Revenue Recognition. We recognize revenue in accordance with the Software Revenue Recognition Topic of the FASB’s Accounting Standards Codification. We recognize license revenues in connection with license agreements for standard proprietary software upon delivery of the software, provided we deem collection to be probable, the fee is fixed or determinable, there is evidence of an arrangement, and VSOE exists with respect to any undelivered elements of the arrangement. We generally bill maintenance fees annually in advance and recognize the resulting revenues ratably over the term of the maintenance agreement. We derive revenues from services which primarily include consulting, implementation, and training. We bill for these services primarily under time and materials arrangements and recognize fees as we perform the services. Deferred revenues represent advance payments or billings for software licenses, services, and maintenance billed in advance of the time we recognize revenues. We record revenues from sales of third-party products in accordance with Principal Agent Considerations within the Revenue Recognition Topic of the FASB’s Accounting Standards Codification. Furthermore, we evaluate sales through our indirect channel on a case-by-case basis to determine whether the transaction should be recorded gross or net, including but not limited to assessing whether or not we: (1) act as principal in the transaction, (2) take title to the products, (3) have risks and rewards of ownership, such as the risk of loss for collection, delivery, or returns, and (4) act as an agent or broker with compensation on a commission or fee basis. In most cases, we record our sales through the DMI channel on a gross basis.

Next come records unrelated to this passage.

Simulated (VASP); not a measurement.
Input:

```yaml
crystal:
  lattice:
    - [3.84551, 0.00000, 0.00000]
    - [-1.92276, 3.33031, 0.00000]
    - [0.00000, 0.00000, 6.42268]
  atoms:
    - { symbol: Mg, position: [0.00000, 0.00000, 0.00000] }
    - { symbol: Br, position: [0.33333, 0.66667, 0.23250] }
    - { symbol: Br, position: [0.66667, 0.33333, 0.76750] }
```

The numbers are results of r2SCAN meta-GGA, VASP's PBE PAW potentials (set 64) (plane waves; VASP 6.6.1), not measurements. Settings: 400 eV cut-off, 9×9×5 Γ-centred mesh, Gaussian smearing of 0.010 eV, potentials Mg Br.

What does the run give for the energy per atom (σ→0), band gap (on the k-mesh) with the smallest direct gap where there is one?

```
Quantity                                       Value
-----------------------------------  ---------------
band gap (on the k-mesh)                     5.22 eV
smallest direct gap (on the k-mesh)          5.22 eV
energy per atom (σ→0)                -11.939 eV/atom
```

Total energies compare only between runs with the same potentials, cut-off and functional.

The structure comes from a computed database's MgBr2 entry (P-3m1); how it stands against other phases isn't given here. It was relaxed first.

Generally, our software products do not require significant modification or customization. Installation of the products is routine and is not essential to their functionality. Our sales frequently include maintenance contracts and professional services with the sale of our software licenses. We have established VSOE for our maintenance contracts and professional services. We determine fair value based upon the prices we charge to customers when we sell these elements separately. We defer maintenance revenues, including those sold with the initial license fee, based on VSOE, and recognize the revenue ratably over the maintenance contract period. We recognize consulting and training service revenues, including those sold with license fees, as we perform the services based on their established VSOE. We determine the amount of revenue we allocate to the licenses sold with services or maintenance using the “residual method” of accounting. Under the residual method, we allocate the total value of the arrangement first to the undelivered elements based on their VSOE and allocate the remainder to license fees.

Allowance for Doubtful Accounts. We maintain allowances for doubtful accounts for estimated losses resulting from the inability of customers to make required payments. If the financial condition of these customers were to deteriorate, resulting in an impairment of their ability to make payments, we may require additional allowances or we may defer revenue until we determine that collectability is probable. We specifically analyze accounts receivable and historical bad debts, customer creditworthiness, current economic trends and changes in customer payment terms when we evaluate the adequacy of the allowance for doubtful accounts.

Valuation of Long-Lived and Intangible Assets. In accordance with the Intangibles-Goodwill and Other Topic of the FASB’s Accounting Standards Codification, we do not amortize goodwill and other intangible assets with indefinite lives. Our goodwill is subject to annual impairment tests, which require us to estimate the fair value of our business compared to the carrying value. The impairment reviews require an analysis of future projections and assumptions about our operating performance. Should such review indicate the assets are impaired, we would record an expense for the impaired assets.

In accordance with the Property, Plant, and Equipment Topic of the FASB’s Accounting Standards Codification, long-lived assets, such as property and equipment and intangible assets, are reviewed for impairment whenever events or changes in circumstances indicate that the carrying amount of an asset may not be recoverable. Recoverability would be measured by a comparison of the carrying amount of an asset to the estimated undiscounted future cash flows expected to be generated by the asset. If the carrying amount of an asset exceeds its estimated future cash flows, we recognize an impairment charge in the amount by which the carrying amount of the asset exceeds the fair value of the asset. The determination of estimated future cash flows, however, requires management to make estimates. Future events and changes in circumstances may require us to record a significant impairment charge in the period in which such events or changes occur. Impairment testing requires considerable analysis and judgment in determining results. If other assumptions and estimates were used in our evaluations, the results could differ significantly.

Annual tests or other future events could cause us to conclude that impairment indicators exist and that our goodwill is impaired. For example, if we had reason to believe that our recorded goodwill and intangible assets had become impaired due to decreases in the fair market value of the underlying business, we would have to take a charge to income for that portion of goodwill or intangible assets that we believed was impaired. Any resulting impairment loss could have a material adverse impact on our financial position and results of operations. At July 31, 2016, our goodwill balance was $18.7 million and our intangible assets with definite lives balance was approximately $1.6 million, net of accumulated amortization.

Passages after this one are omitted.